Should Win: “Her,” Spike Jonze

Should’ve Been Nominated: “Inside Llewyn Davis,” Joel & Ethan Coen

An undeserving win for Best Picture must be backed up by a few more undeserving accolades, so why not award the fitfully amusing mess of a script in “American Hustle”? It’s certainly no worse than last year’s winner, “Django Unchained.” Spike Jonze’s first solo script for “Her” is the sort of masterpiece that would work equally well as literature. The same could be said of Joel and Ethan Coen’s exasperatingly snubbed ode to early ’60s folk music (I’m guessing it was deemed too downbeat by crestfallen voters).

Best Adapted Screenplay

Will Win: “12 Years a Slave,” John Ridley

Should Win: “Before Midnight,” Julie Delpy, Ethan Hawke and Richard Linklater

Should’ve Been Nominated: “The Spectacular Now,” Scott Neustadter and Michael H. Weber

I will be perfectly happy to see John Ridley win for his beautifully eloquent script, though no nominee rivals the delicious verbal duels or piercing insight of “Before Midnight.” One of the year’s most overlooked films, the smashing coming-of-age drama, “The Spectacular Now,” deserved a nomination for its marvelously observant script stripped entirely of genre clichés.

Best Animated Film

Will Win: Frozen

Should Win: The Wind Rises

Should’ve Been Nominated: Is the Man Who Is Tall Happy?

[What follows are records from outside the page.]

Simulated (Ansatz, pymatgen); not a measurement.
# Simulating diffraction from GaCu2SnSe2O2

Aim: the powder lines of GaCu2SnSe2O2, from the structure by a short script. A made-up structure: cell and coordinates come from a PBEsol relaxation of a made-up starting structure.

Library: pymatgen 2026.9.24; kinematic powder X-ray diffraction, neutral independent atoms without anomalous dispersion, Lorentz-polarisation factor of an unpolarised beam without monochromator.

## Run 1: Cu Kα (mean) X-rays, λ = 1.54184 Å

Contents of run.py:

Considering the uninspired winners that have taken the award in previous years, I’m expecting Disney to bulldoze Hayao Miyazaki’s elegant final masterwork. Why oh why does the Academy insist on nominating commercial garbage like “Despicable Me 2” instead of avant-garde gems like Michel Gondry’s animated conversation with Noam Chomsky?

Best Cinematography

Will Win: Gravity

Should Win: Gravity

Should’ve Been Nominated: 12 Years a Slave

In a previous blog, I listed the six films that Emmanuel Lubezki should’ve already won the Oscar for. There’s no cinematographer in the business more exciting or innovative than this guy, and he certainly deserves the award this year. But it’s a travesty that Sean Bobbitt was left off the list, considering his magnificent, Lubezki-like long takes and gorgeously harrowing compositions.

Best Editing

Will Win: American Hustle

Should Win: 12 Years a Slave

Should’ve Been Nominated: Upstream Color

The dizzying editing in “Hustle” was more of a problem than a plus. In contrast, “12 Years a Slave” was impeccably paced from its first frame to its last. Apparently a technicality also caused Shane Carruth and David Lowery’s astonishingly abstract, Malick-inspired editing in “Upstream Color” to be ineligible. It was the year’s most accomplished job of editing, no question.

Best Documentary

Since my cousin, Jeremy Scahill, is a nominee in this category, I will refrain from the usual analysis, opting instead to say that I am extremely happy to see both “Dirty Wars” and “The Act of Killing” on the list, though it’s a shame that Sarah Polley’s brilliant “Stories We Tell” was snubbed. Considering that Oscar voters have recently favored crowd-pleasers over vital wake-up calls, I’m predicting that “20 Feet from Stardom” will take home the prize.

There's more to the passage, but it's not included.